V. Santamaria de Mingo, El Pensament de Salvador Dalí en el llindar dels anys trenta, Castellón de la Plana, 2005, no. 23, p. 313 (illustrated p. 216).
Exhibited
Tokyo, Prince Hotel Gallery, Salvador Dalí, 1964, no. 24, (illustrated).
Special Notice
Artist's Resale Right ("Droit de Suite"). Artist's Resale Right Regulations 2006 apply to this lot, the buyer agrees to pay us an amount equal to the resale royalty provided for in those Regulations, and we undertake to the buyer to pay such amount to the artist's collection agent. VAT rate of 5% is payable on hammer price and at 20% on the buyer's premium.
Sale Room Notice
Please note this lot should be starred in the catalogue.

Lot Essay

Yin et yang ampurdanais is an eerie, psychological landscape based on the desolate plains of Salvador Dalí's Catalonian homeland. Small scattered clouds are strewn across an oppressively vast sky with the sweeping and sparsely populated terrain of the Ampurdàn region below. This plain stretches from the town of Figueras to the Alberes hills, beyond which lies the fishing village of Cadaqués and Dalí's home village of Port Lligat. The Alberes hills can be seen in the far distance, rendered in a fluid Calligraphic line, with a whitewashed village nestled at their feet. It was here that Dalí spent many summers as a child, and his recollections of this formative period were portrayed in many of his most haunting Surrealist compositions. During the 1930s, Dalí would depict this landscape again and again, using it as the basis for his newly-developed 'paranoiac-critical' method of highly subjective associations.

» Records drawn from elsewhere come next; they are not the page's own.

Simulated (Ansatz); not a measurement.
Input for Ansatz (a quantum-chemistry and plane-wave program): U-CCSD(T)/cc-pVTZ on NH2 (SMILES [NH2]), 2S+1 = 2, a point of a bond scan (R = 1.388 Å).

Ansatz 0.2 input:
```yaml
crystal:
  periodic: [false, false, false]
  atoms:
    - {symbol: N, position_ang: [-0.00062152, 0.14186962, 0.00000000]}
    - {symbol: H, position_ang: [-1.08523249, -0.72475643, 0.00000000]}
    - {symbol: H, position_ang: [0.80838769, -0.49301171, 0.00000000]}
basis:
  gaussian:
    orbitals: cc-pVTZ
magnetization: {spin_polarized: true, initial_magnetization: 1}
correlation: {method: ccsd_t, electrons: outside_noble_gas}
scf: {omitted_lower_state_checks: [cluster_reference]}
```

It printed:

Yin et yang ampurdanais was painted during the most important period of Dalí's career. He was now at the height of his powers as a painter, a writer, and a thinker, and his startlingly inventive talent was drawing attention and patronage in Paris, London, and New York. But this was also an ominous period of political uncertainty in Europe, especially in Spain, and one of dramatic personal change for Dalí. In 1934, Dalí married Gala, his muse, manager, and lifelong companion. His union with a divorce, and a provocative public statement about his deceased mother, caused a terrible rupture within his family, prompting Dalí's father to banish him and strip him of any inheritance. At the same time, Dalí faced a deteriorating relationship with the leader of the Surrealist movement - André Breton - for his unwillingness to expel political references from his paintings. Being disillusioned by the censorious attitude of the Surrealists and deeply upset by his family's disapproval, Dalí sought to vanquish his father figures through his art, later beginning his Diary of a Genius with the Freud quote: 'He is a hero who revolts against paternal authority and conquers it' (S. Freud quoted in S. Dalí, Diary of a Genuis, London, 1994, p. 19). This theme appears repeatedly in Dalí's paintings of the 1930s both as references to the legend of William Tell and through depictions of a father and son walking alone though arid landscapes, as in the present work.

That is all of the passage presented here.